The strikes that could affect your summer holiday – and how to claim compensation


Airport staff are expected to strike at various key European destinations this summer, including in France, Italy and the Netherlands. However, expected strikes at Gatwick airport have been (at least temporarily) postponed.

Here we round up the travel strikes across the UK and Europe in the coming months, with advice on what to do if your plans are affected.

This page will be regularly updated to reflect the latest information, but note that some strikes are announced with little notice.


Travel disruption this summer

Paris: Airports (July 17)

Airport workers at both Roissy-Charles de Gaulle and Orly airports in Paris have called for walkouts on July 17, just 10 days before the beginning of the Olympics. It could cause delays in baggage handling and at check-in, although flights themselves should not be affected.

Italy: Airports (July 21)

Milan Linate and Bergamo Orio al Serio are expected to be hit with strike action on July 21. Delays will be felt most keenly between 1-5pm, in a repeat of a walkout taken earlier in the month by unionised staff. Italy’s transport unions are forbidden from striking during the height of the summer, so further action is not expected.

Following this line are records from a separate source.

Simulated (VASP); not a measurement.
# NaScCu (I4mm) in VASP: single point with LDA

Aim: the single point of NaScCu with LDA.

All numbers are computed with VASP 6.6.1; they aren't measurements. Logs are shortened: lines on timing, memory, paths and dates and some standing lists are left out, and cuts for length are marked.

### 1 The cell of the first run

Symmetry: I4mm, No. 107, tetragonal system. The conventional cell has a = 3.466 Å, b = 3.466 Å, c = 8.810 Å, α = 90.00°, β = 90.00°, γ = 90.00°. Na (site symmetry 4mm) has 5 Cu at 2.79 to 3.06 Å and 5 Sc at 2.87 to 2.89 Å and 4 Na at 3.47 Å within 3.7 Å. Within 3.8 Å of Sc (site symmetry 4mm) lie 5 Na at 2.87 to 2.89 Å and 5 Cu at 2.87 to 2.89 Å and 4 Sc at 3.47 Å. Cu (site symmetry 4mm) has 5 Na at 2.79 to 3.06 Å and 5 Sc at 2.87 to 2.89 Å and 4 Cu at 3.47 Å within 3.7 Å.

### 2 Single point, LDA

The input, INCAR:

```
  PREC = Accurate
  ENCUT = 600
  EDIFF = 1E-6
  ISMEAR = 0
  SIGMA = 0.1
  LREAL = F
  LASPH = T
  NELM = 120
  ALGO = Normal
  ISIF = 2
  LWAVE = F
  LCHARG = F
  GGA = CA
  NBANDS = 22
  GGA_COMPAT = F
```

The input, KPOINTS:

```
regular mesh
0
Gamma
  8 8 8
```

France: Motorways (throughout the summer)

Those driving throughout France should brace for a series of strikes across the country’s motorways throughout the summer. Protesting a falling number of staff members, workers on both the Autoroutes du Sud (ASF) and Vinci motorways have begun a series of walkouts. Exact dates are unclear, but those expecting to drive on either road should, especially at weekends, be prepared for delays.

Netherlands: Public transport (September 12)

Ahead of a budget announcement by the Dutch government, public transport workers have announced a walkout in the country’s largest cities on September 12. Services in Amsterdam, Rotterdam and The Hague will be impacted, with further strikes possible after that date.


What to do if your travel plans are affected by strike action

Before travelling, check whether there are any strikes in your destination and plan accordingly. Localised train strikes, for example, could create issues travelling from the airport upon arrival. Below, we outline your rights for major modes of transport.

Flights

If your flight is delayed or cancelled due to strike action, contact your airline immediately. Airlines are obliged to offer assistance such as food and drink or accommodation for extensive delays due to industrial action. Your airline is also obliged to place you on the next available flight. Or, if the delay lasts for more than five hours, you can withdraw from your flight and ask for a refund.

For flights that are cancelled outright, whether you are entitled to compensation depends on if the strike is considered to be something the airline could control. If so, you will only be entitled to compensation if your carrier informs you your flight is cancelled less than 14 days from the date you’re due to fly. But in the case of European air traffic control strikes, this wouldn’t be seen as the airline’s responsibility.

Check that your travel insurance covers you in the event of strike action. But be aware that once the industrial action has been announced, even without precise dates, you will not be able to buy cover for strikes.

For more information on what to do if your flight is delayed or cancelled, read our comprehensive guide here.

Trains and Eurostar services

If you have purchased an advance ticket and the train is rescheduled or cancelled due to strike action, you are entitled to a change or refund.

The refund process depends on each operator, but most have a straightforward “delay repay” system. Be sure to contact the retailer you purchased the ticket from.

As for Eurostar, if your train has been cancelled or is announced as delayed before departure by more than 60 minutes, you can reschedule your trip for another date or swap your ticket for an e-voucher, which you can use to rebook later in the year or claim a cash refund. Those whose trains are delayed after departure are entitled to partial refunds, depending on the length of the delay. Find more information here.

Ferries

According to the trade body Abta, if your ferry is expected to be delayed or cancelled, you should be provided with free snacks, meals and refreshments in relation to the waiting time. Refreshments should be provided even if the reason for the cancellation is bad weather (considered out of the company’s control).

When your ferry operator cancels your service due to strike action, it should offer the choice of an alternative or a refund.

You are entitled to compensation of 25 per cent of your ticket price, for that part of the affected journey, if your service is delayed in arrival by at least:

  • one hour for a journey of four hours

  • two hours for a journey between four and eight hours

  • three hours for a journey between eight and 24 hours

  • six hours for a journey of more than 24 hours

If the delay exceeds double the time set out, the compensation should be 50 per of the ticket price. The ferry operator must pay compensation within one month of the submission of a substantiated claim for compensation. Passengers should note that compensation isn’t payable where the delay was caused by weather conditions endangering the safe operation of the ferry or by extraordinary and unavoidable circumstances that hindered the sailing.

This piece is kept regularly updated with the latest strike news.